Last week we wrote about the U.S. Consumer Financial Protection Bureau’s ongoing crusade aiming to simplify credit card agreements, even as the CFPB’s own survey had found that consumers reported to be fairly satisfied with how the current, post-CARD Act, version is presenting the terms and conditions of these contracts.
As promised, the CFPB has now released its vision of a “shorter, simpler credit card agreement” and has posted it on its website for comments. Well, having reviewed CFPB’s version and compared it to a generic agreement, my conclusion is that it is neither shorter, nor simpler, although it is made to look that way. Let me explain.
CFPB’s Proposed Agreement
The bureau has split the credit card agreement into two separate parts. The first one lists the terms and conditions of the contract, which runs into two pages and I think that most Americans who have ever applied for credit cards will find it familiar.

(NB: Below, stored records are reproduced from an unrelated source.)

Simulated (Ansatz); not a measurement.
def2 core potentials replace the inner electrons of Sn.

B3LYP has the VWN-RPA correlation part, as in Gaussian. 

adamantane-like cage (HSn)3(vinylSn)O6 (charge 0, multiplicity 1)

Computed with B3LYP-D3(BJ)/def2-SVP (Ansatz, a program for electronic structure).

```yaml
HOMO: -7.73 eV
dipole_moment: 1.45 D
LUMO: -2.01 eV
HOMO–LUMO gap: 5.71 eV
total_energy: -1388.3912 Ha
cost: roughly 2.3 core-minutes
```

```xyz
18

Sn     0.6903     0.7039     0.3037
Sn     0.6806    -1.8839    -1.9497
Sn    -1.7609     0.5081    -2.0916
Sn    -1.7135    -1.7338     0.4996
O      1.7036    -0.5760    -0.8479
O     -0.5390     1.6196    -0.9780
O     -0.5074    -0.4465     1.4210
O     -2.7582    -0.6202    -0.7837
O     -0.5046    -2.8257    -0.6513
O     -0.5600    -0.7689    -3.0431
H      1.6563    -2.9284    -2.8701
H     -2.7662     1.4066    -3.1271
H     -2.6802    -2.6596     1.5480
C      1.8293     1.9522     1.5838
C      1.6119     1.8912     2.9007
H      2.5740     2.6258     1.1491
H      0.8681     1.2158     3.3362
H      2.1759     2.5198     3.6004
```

The second part of the agreement consists of definitions of the terms used in the contract, listed in an alphabetical order. It runs into six pages, extending the total length of the agreement to eight pages, although it is presented as not being a part of the agreement.
Now let’s see how the proposed version compares to a currently used generic agreement.
CFPB vs. American Express
You can find generic versions of the agreements used by U.S. banks on CFPB’s website here. I picked the agreement used by American Express Bank, FSB, because this is one of the biggest U.S. issuers and I’m pretty sure it is fairly representative for the field.
The first observation is that the AmEx agreement, just like the CFPB’s, is split into two separate parts. The first one contains the terms and conditions and the second — titled “Supplement to the Cardmember Agreement” — provides explanations of terms, as well as a description of the associated rewards program.
Both agreements run into eight pages, even though the CFPB version does not have to describe a rewards program, which takes about a page of AmEx’s. So CFPB’s agreement is in fact a page longer than AmEx’s.
But has the CFPB managed to simplify the agreement? Well, let’s look at how the agency’s version explains the way interest is calculated:
How is interest calculated?
We calculate interest using the daily balance method with compounding. This means that interest compounds daily.
We will not charge you interest on purchases if you pay your full account balance by the due date each month. This is called a grace period. If you do not take advantage of the grace period, we will charge interest starting the day you make a purchase. If you do not pay your full account balance on time in any month you will lose your grace period until you pay your full account balance on time x months in a row. You pay interest on cash advances or balance transfers from [date].
Here is how AmEx has done it:
We use the Average Daily Balance method (including new transactions) to figure interest charges for each balance. The total interest charged for a billing period is the sum of the interest charged on each balance.
The interest charged for a balance in a billing period, except for variations caused by rounding, equals:
- Average Daily Balance (ADB) x
- Daily Periodic Rate (DPR) x
- number of days the DPR was in effect.
To get the ADB for a balance, we add up its daily balances. Then we divide the result by the number of days the DPR for that balance was in effect. If the daily balance is negative, we treat it as zero.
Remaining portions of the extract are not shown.